A. New contract. After debts have been incurred, the subscribers to the capital stock in a corporation who are also its promoters and organizers, cannot by a new agreement release themselves from liability upon such subscriptions: Gaff v. Flesher, 33 O. S. 107.

An agreement between the officers of a corporation and a subscriber, whereby he is relieved from his subscription to take a certain number of shares of stock in pay therefor, and instead thereof, he is to take a smaller number of shares, is invalid as far as prejudicial to subsequent subscribers, who subscribed in reliance upon the validity of such subscription: Jewett v. Railway, 34 O. S. 601.

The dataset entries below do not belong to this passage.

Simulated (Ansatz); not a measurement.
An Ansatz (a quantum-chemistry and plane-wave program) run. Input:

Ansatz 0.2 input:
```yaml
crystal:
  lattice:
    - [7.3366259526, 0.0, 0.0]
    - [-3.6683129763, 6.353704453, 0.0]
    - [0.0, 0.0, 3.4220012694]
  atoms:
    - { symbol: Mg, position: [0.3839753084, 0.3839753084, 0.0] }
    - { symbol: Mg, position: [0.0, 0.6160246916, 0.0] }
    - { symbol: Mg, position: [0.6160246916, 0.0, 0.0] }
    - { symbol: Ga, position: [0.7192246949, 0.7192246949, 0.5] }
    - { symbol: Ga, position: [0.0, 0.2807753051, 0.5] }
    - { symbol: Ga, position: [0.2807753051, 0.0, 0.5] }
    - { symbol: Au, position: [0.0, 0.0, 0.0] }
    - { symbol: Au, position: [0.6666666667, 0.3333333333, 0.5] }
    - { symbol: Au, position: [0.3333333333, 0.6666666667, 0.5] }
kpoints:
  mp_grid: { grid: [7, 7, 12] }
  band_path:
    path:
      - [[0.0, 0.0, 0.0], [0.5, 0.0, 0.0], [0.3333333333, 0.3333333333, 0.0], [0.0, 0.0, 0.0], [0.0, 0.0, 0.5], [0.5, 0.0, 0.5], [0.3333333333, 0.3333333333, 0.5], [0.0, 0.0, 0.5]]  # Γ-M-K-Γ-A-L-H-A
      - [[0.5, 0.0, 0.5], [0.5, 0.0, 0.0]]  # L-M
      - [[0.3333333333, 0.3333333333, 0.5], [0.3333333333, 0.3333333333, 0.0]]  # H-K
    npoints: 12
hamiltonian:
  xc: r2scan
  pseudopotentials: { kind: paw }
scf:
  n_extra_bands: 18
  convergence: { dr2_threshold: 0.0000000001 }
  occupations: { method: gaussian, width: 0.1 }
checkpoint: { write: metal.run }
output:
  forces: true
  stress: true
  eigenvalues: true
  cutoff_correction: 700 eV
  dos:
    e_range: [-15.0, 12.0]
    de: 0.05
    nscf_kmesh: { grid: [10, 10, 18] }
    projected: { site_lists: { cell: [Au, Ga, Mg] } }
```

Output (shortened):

Neither a promoter nor some of the stockholders called at a meeting can release subscriptions on the ground of misrepresentations made by the promoter: Royce v. Tyler, 2 O. C. C. 175, 1 O.

C. D. 428.

An oral agreement made between a subscriber to corporate stock and the president of the corporation, that a third person will assume and pay part of such subscription, and that the corporation will only hold the original subscriber for the difference between the amount of the original subscription and the amount which such third person agrees to pay, is inoperative in an action for the benefit of the creditors of such corporation: Bank v. Varnish Co., 8 O. C. C. 563, 4 O. C. D. 511.

B. Change in purpose of corporation. A material change in the purpose of the corporation after contracts of subscription are entered into renders such contracts invalid and unenforceable as against the objection of the subscriber; Railroad v. Elliot, 10 O. S. 57; James v. Railroad, 2 D. 261.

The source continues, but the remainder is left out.